About this clown

My photo
I often feel that we're all spinning slowly... like a mirror ball. Yes, we are all mirrors to each other. And so, it is the Light between us that I hope to help reveal and celebrate. /// J'ai souvent l'impression que nous sommes une boule disco qui tourne lentement. Nous sommes tous des miroirs pour les uns les autres. C'est donc la lumière qu'il y a entre nous que j'espère contribuer à souligner et à célébrer.

Sunday, April 29, 2012

The sap of r)evolution

It's hard to make sense of what's been happening; there are moments when I wonder: how I can consider myself to be a writer, when I'm not actually writing?  Though )at the risk of being redundant) somehow it also makes so much sense:The readjustment, the adaptation, the unceasing movement of impressions and emotions... my need to let this process unfold within, in its own time, and away from the screen.  There is so much happening inside, that I can't keep up the transparent and immediate processing the way I usually do.

Transparent and immediate processing has been a cause of mine.  Lately, I've embraced what I consider to be a yin approach (my own sense)... no words, no conceptualization... only this ineffable mystery of unconscious gestation and silence.


... Meanwhile...
in the streets of Montréal city...
a revolution is wanting to take place.

The students are still on strike!
Protests and marches are happening daily now.
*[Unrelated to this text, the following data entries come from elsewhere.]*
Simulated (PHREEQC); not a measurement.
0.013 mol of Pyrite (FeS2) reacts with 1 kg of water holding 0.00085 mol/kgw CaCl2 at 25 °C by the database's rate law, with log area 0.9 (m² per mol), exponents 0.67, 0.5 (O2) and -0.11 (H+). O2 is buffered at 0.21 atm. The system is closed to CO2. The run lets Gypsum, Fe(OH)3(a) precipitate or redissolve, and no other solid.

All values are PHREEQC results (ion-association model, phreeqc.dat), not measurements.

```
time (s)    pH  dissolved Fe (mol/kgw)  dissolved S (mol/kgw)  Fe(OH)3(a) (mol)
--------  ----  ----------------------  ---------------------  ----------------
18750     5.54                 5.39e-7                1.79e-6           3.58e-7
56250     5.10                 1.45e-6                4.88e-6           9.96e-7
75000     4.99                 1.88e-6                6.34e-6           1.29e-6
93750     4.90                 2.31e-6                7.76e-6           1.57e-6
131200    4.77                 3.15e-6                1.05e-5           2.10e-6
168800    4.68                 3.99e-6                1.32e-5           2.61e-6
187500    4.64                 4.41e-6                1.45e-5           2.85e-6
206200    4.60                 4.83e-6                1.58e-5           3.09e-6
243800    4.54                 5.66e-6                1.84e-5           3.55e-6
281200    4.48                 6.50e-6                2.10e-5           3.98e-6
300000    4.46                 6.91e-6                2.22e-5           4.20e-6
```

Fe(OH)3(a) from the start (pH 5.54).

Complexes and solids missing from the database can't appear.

Two days ago (April 25th), I watched this video on Facebook:


I watched this video and I thought of one thing: Prague.

Such mobilization, such fervor, such numbers... It's so important that we remember the amount of power that a people can have, if only enough individuals dare get out and stand up, together.  ''Un pueblo, undo, nunca sera vincido!''
Hold on seers, revolutions take months to unfold... evolutions take centuries.

Now let me say this,
My roommates have been passionately involved in the student movement, while I have personally found it more difficult to fully identify with the arguments and the cause.  I am not in school anymore, for one thing; but that's not a real reason, because I still consider the education system to be the concern of all citizens.  So the reason why I've been tentative about wearing ''the red square'' - the symbol of this strike - is because I don't think we're highlighting the real issues, the real incentives, the real needs...

 And besides, I am after all a good Libra; I can very well empathize with multiple perspectives.

''These students are complaining with their mouths full; tuition in Québec is still one of the lowest in America, and in the world.''
True, and...

''Education is at the very foundation of a society.  In a true democracy, it should be public and free.''
This needs more exploration and nuancing, but I'd say that I basically agree.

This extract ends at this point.